In Kennedy, the court considered whether the RHC properly rejected a 1994 complaint by tenants alleging that they had been overcharged from the time their rent ceiling was erroneously calculated eight years earlier. See 709 A.2d at 95. In June 1986, the housing provider in Kennedy filed a certificate of Election of Adjustment of General Applicability that reported an erroneously high rent ceiling due to a miscalculation in applying the consumer price index to the ceiling. *fn7 Rent adjustments filed in subsequent years, which were themselves proper, were calculated using the erroneous 1986 figure. In affirming the RHC's ruling, we concluded that a challenge to the filing made eight years earlier was precisely what section 2516 (e) was designed to preclude. See 709 A.2d at 99. Because the individual adjustments made in 1991-94 (less than three years prior to the filing of the complaint) were themselves proper, notwithstanding the error made in the 1986 filing, we held that the tenants' challenge to the rent ceilings predicated on the asserted eight year-old adjustment was properly rejected. See id.
One need look no further than the RHC's decision in this case to see the proper application of the holding in Kennedy and its interplay with section 2516 (e). The tenant argued before the RHC that the lawful rent ceiling was $218, the amount established before the 1987 filing (which increased the rent ceiling to $228) because the 1987 filing was defective. Relying on Kennedy, the RHC held that the three-year statute of limitations barred an inquiry into the correctness of the 1987 rent ceiling filing. *fn8 Because a challenge by the tenant to the 1987 filing was barred by the three-year limitations period, the rent ceiling of $228 established in that filing was a lawful rent ceiling, even though, as the RHC noted, the filing was in fact defective.

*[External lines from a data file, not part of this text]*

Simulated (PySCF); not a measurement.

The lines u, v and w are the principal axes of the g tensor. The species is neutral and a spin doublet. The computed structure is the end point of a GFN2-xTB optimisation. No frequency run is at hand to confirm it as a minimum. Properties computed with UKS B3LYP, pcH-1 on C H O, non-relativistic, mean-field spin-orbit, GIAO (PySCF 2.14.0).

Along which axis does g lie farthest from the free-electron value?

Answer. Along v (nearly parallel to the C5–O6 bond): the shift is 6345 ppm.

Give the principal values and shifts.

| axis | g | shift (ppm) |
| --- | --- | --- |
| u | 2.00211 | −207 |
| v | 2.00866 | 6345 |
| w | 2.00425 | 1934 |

The question we must now answer is whether either a subsequent rent ceiling filing *fn9 or a subsequent rent adjustment superseded the rent ceiling established by the 1987 filing. With respect to the latter, Majerle contends that the rent adjustment made on September 1, 1989, increasing the rent to $250, is not subject to challenge because it was imposed beyond the period established by the statute of limitations. Therefore, Majerle contends that amount constitutes the lawful rent ceiling. We disagree.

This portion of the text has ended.